As a distraction from the stresses and strains of trying to find gainful employment in a post-Brexit but pre-actual Brexit world on the brink of nuclear war, we went to the Norland Scarecrow Festival.
It is, as it sounds, a scarecrow festival in Norland which is a bit of Halifax far enough from the rest of Halifax to be nice and picturesque. And hilly. And where the townsfolk make scarecrows to stick outside their houses. Born from a celebration of the Millenium (because what says “happy new century better than straw filled fear golems?), each year is a different theme. This year was “Heroes & Villains.”
I’m going to say it now, the Scarecrow Festival doesn’t grab me. It’s not the most exciting thing. It’s ridiculously popular, judging by how far down the field we were parking, but then – weirdly – you didn’t see enough people on the roads of unenjoyable gradients to fully account for all the cars in the car park.
But hey ho.
We haven’t been to the festival for a few years, because I am a miserable straw-hating curmudgeon who, if nothing else, is still traumatised by the time there was a scarecrow of Charles Dickens surrounded by pictures of all his famous works, including (and I’m not sure this actually *was* his) A Muppet Christmas Carol.
I tried my best to approach the trip to Norland with a Pollyanna attitude. But it quickly wore off as it became clear that less and less houses in the nice bit of Norland had done scarecrows. In fact, if it wasn’t for one house who really goes to town each year, it wouldn’t be worth turning up – this year they did the frickin’ Guardians of the Galaxy (except they didn’t say frickin’) minus Drax, and Yondo and Nebula and the one with the antennae. But otherwise Starlord, Gamora, Rocket and Groot in scarecrow form were rather excellent.
As was the slightly meta scarecrow of Batman villain Scarecrow. But the Lego version.
And the Alice In Wonderland was brilliant too, if only for the incredibly amount of wires snaking out of the garage to power everything.
And, of course, Donald J Trump was there, with a sign asking you to judge if he was a hero or villain. I’d say that they wasted a lot of time on the sign, as it’s entirely clear which camp he falls into (Camp David, in case anything kicks off).

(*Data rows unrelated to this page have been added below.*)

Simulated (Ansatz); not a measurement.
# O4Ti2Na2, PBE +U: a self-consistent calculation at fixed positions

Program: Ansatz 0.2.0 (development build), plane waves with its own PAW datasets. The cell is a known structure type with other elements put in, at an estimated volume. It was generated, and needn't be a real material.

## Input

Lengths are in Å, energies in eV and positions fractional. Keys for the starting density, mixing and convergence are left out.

But it still didn’t do it for me. The scarecrows made by the kids in some sort of nursery were just baffling. And the man who saw The Flash and then proceeded to sing the theme from Flash Gordon just deserved to be taken on one side and taught about how these things work.
But hey, it’s not every day you get to make innuendo-laden comments about a decorative historic organ. In a school playground of all places.